Build Your First Text Classifier in Python with Logistic Regression

Text classification is the automatic process of predicting one or more categories given a piece of text. For example, predicting if an email is legit or spammy. Thanks to Gmail’s spam classifier, I don’t see or hear from spammy emails!

Spam classification

Other than spam detection, text classifiers can be used to determine sentiment in social media texts, predict categories of news articles, parse and segment unstructured documents, flag the highly talked about fake news articles and more.

Text classifiers work by leveraging signals in the text to “guess” the most appropriate classification. For example, in a sentiment classification task, occurrences of certain words or phrases, like slow,problem,wouldn't and not can bias the classifier to predict negative sentiment.

The nice thing about text classification is that you have a range of options in terms of what approaches you could use. From unsupervised rules-based approaches to more supervised approaches such as Naive Bayes, SVMs, CRFs and Deep Learning.

In this article, we are going to learn how to build and evaluate a text classifier using logistic regression on a news categorization problem. The problem while not extremely hard, is not as straightforward as making a binary prediction (yes/no, spam/ham).

Here’s the full source code with accompanying dataset for this tutorial. Note that this is a fairly long tutorial and I would suggest that you break it down to several sessions so that you completely grasp the concepts. 

HuffPost Dataset

The dataset that we will be using for this tutorial is from Kaggle. It contains news articles from Huffington Post (HuffPost) from 2014-2018 as seen below. This data set has about ~125,000 articles and 31 different categories

Figure 1: Articles distribution from 2014-2018

Now let’s look at the category distribution of these articles (Figure 2). Notice that politics has the most number of articles and education has the lowest number of articles ranging in the hundreds.

So, nothing surprising in the category distribution other than we have much fewer articles to learn from categories outside POLITICS.

Figure 2: Number of articles per category

Now, let’s take a quick peek at the dataset (Figure 3).

Figure 3: Sneak peak of the news dataset

Notice that the fields we have in order to learn a classifier that predicts the category include headline, short_description, link and authors

The Challenge

As mentioned earlier, the problem that we are going to be tackling is to predict the category of news articles (as seen in Figure 3), using only the description, headline and the url of the articles. 

Without the actual content of the article itself, the data that we have for learning is actually pretty sparse – a problem you may encounter in the real world. But let’s see if we can still learn from it reasonably well. We will not use the author field because we want to test it on articles from a different news organization, specifically from CNN. 
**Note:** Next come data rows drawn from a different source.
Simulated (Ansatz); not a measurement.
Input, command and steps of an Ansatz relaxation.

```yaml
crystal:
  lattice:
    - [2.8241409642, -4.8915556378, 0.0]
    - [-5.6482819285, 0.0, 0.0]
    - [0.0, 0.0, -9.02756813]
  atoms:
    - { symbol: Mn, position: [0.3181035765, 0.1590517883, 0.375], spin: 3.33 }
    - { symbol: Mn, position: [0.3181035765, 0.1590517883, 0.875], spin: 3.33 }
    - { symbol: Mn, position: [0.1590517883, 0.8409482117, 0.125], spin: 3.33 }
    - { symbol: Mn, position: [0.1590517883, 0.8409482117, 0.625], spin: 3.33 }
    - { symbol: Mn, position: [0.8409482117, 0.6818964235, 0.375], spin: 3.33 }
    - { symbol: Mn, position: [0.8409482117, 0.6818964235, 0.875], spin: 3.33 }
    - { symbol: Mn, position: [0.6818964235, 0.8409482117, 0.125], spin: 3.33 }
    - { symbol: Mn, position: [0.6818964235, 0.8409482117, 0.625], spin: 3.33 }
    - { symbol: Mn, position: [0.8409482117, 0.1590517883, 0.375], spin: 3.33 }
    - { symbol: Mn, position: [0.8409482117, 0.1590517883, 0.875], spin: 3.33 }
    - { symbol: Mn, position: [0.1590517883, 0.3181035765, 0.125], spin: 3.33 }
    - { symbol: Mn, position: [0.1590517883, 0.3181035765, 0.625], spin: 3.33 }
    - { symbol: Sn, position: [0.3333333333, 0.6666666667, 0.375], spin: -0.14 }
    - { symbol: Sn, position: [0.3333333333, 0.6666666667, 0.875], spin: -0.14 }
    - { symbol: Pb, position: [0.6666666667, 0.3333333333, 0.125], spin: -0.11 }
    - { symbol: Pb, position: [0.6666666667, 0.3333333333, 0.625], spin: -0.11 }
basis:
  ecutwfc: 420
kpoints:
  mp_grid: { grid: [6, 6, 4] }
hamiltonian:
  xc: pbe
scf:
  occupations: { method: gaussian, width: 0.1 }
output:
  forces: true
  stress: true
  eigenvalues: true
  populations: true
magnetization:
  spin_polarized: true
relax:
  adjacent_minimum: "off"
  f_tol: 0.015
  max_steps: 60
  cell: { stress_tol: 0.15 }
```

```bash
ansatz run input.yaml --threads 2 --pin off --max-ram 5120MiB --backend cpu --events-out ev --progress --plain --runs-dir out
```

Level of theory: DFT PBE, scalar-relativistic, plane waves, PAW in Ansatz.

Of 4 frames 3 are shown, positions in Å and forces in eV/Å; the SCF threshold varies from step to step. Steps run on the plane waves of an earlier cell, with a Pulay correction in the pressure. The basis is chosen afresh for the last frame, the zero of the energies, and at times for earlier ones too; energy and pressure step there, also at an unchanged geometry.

In this tutorial, we will use the Logistic Regression algorithm to implement the classifier. In my experience, I have found Logistic Regression to be  very effective on text data and the underlying algorithm is also fairly easy to understand. More importantly, in the NLP world, it’s generally accepted that Logistic Regression is a great starter algorithm for text related classification

Feature Representation

Features are attributes (signals) that help the model learn. This can be specific words from the text itself (e.g. all words, top occurring terms, adjectives) or additional information inferred based on the original text (e.g. parts-of-speech, contains specific phrase patterns, syntactic tree structure).

For this task, we have text fields that are fairly sparse to learn from. Therefore, we will try to use all words from several of the text fields. This includes the description, headline and tokens from the url. The more advanced feature representation is something you should try as an exercise.

Feature Weighting

Not all words are equally important to a particular document / category. For example, while words like ‘murder’, ‘knife’ and ‘abduction’ are important to a crime related document, words like ‘news’ and ‘reporter’ may not be quite as important. 

In this tutorial, we will be experimenting with 3 feature weighting approaches. The most basic form of feature weighting, is binary weighting. Where if a word is present in a document, the weight is ‘1’ and if the word is absent the weight is ‘0’. 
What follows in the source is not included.